The International Laws of Belligerent Occupation

Francis A. Boyle is a professor of international law at the University of Chicago and a Defence Lawyer at the International Court of Justice. He received his Master’s Degree and PhD in Political Science, as well as his Doctor of Law from Harvard University. He is the author of numerous books including, The Future of International Law and American Foreign Policy, World Politics and International Law, Defending Civil Resistance Under International Law, and Palestine, Palestinians, and International Law.

by Professor Francis Boyle
Professor of International Law, University of Illinois

Belligerent occupation is governed by The Hague Regulations of 1907, as well as by the Fourth Geneva Convention of 1949, and the customary laws of belligerent occupation. Security Council Resolution 1322 (2000), paragraph 3 continued: “Calls upon Israel, the occupying Power, to abide scrupulously by its legal obligations and its responsibilities under the Fourth Geneva Convention relative to the Protection of Civilian Persons in a Time of War of 12 August 1949;...” Again, the Security Council vote was 14 to 0, becoming obligatory international law.

The Fourth Geneva Convention applies to the West Bank, to the Gaza Strip, and to the entire City of Jerusalem, in order to protect the Palestinians living there. The Palestinian People living in this Palestinian Land are “protected persons” within the meaning of the Fourth Geneva Convention. All of their rights are sacred under international law.

There are 149 substantive articles of the Fourth Geneva Convention that protect the rights of every one of these Palestinians living in occupied Palestine. The Israeli Government is currently violating, and has since 1967 been violating, almost each and every one of these sacred rights of the Palestinian People recognized by the Fourth Geneva Convention. Indeed, violations of the Fourth Geneva Convention are war crimes.

So this is not a symmetrical situation. As matters of fact and of law, the gross and repeated violations of Palestinian rights by the Israeli army and Israeli settlers living illegally in occupied Palestine constitute war crimes. Conversely, the Palestinian People are defending themselves and their Land and their Homes against Israeli war crimes and Israeli war criminals, both military and civilian.

The U.N. Human Rights Commission

Indeed, it is far more serious than that. On 19 October 2000 a Special Session of the U.N. Commission on Human Rights adopted a Resolution set forth in U.N. Document E/CN.4/S-5/L.2/Rev. 1, “Condemning the provocative visit to al Aqsa Haram Sharif on 28 September 2000 by Ariel Sharon, the Likud party leader, which triggered the tragic events that followed in occupied East Jerusalem and the other occupied Palestinian territories, resulting in a high number of deaths and injuries among Palestinian civilians.” The U.N. Human Rights Commission then said it was “[g]ravely concerned” about several different types of atrocities inflicted by Israel upon the Palestinian People, which it denominated “war crimes, flagrant violations of international humanitarian law and crimes against humanity.”

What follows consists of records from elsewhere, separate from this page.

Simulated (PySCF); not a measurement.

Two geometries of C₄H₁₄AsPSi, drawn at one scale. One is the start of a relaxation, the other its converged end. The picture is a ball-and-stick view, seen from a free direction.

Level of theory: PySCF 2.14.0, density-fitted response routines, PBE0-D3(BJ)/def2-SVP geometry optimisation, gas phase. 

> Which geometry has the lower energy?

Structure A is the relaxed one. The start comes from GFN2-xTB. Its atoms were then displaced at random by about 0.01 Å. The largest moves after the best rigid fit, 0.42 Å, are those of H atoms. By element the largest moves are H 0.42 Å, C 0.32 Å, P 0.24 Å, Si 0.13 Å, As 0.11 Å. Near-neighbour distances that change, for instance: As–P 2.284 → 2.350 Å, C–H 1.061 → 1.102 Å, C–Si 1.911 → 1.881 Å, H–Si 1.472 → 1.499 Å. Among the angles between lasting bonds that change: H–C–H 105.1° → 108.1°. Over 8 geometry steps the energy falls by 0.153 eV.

In operative paragraph 1 of its 19 October 2000 Resolution, the U.N. Human Rights Commission then: “Strongly condemns the disproportionate and indiscriminate use of force in violation of international humanitarian law by the Israeli occupying Power against innocent and unarmed Palestinian civilians...including many children, in the occupied territories, which constitutes a war crime and a crime against humanity;...” And in paragraph 5 of its 19 October 2000 Resolution, the U.N. Human Rights Commission: “Also affirms that the deliberate and systematic killing of civilians and children by the Israeli occupying authorities constitutes a flagrant and grave violation of the right to life and also constitutes a crime against humanity;...” Article 68 of the United Nations Charter had expressly required the U.N.’s Economic and Social Council to “set up” this Commission “for the promotion of human rights.”

Israel’s War Crimes against Palestinians

We all have a general idea of what a war crime is, so I am not going to elaborate upon that term here. But there are different degrees of heinousness for war crimes. In particular are the more serious war crimes denominated “grave breaches” of the Fourth Geneva Convention. Since the start of the Al Aqsa Intifada, the world has seen those inflicted every day by Israel against the Palestinian People living in occupied Palestine: e.g., wilful killing of Palestinian civilians by the Israeli army and Israel’s illegal paramilitary settlers. These Israeli “grave breaches” of the Fourth Geneva Convention mandate universal prosecution for their perpetrators, whether military or civilian, as well as prosecution for their commanders, whether military or civilian, including Israel’s political leaders.

Israel’s Crimes Against Humanity against Palestinians

But I want to focus for a moment on Israel’s “crime against humanity” against the Palestinian People — as determined by the U.N. Human Rights Commission itself, set up pursuant to the requirements of the United Nations Charter. What is a “crime against humanity”? This concept goes all the way back to the Nuremberg Charter of 1945 for the trial of the major Nazi war criminals. And in the Nuremberg Charter of 1945, drafted by the United States Government, there was created and inserted a new type of international crime specifically intended to deal with the Nazi persecution of the Jewish People.

The paradigmatic example of a “crime against humanity” is what Hitler and the Nazis did to the Jewish People. This is where the concept of crime against humanity came from. And this is what the U.N. Human Rights Commission determined that Israel is currently doing to the Palestinian People: Crimes against humanity. Legally, just like what Hitler and the Nazis did to the Jews.

The Precursor to Genocide

Moreover, a crime against humanity is the direct historical and legal precursor to the international crime of genocide as defined by the 1948 Convention on the Prevention and Punishment of the Crime of Genocide. The theory here was that what Hitler and the Nazis did to the Jewish People required a special international treaty that would codify and universalise the Nuremberg concept of “crime against humanity.” And that treaty ultimately became the 1948 Genocide Convention.

In fairness, you will note that the U.N. Human Rights Commission did not go so far as to condemn Israel for committing genocide against the Palestinian People. But it has condemned Israel for committing crimes against humanity, which is the direct precursor to genocide. And I submit that if something is not done quite soon by the American People and the International Community to stop Israeli war crimes and crimes against humanity against the Palestinian People, it could very well degenerate into genocide, if Israel is not there already. And in this regard, Israeli Prime Minister Ariel Sharon is what international lawyers call a genocidaire—one who has already committed genocide in the past.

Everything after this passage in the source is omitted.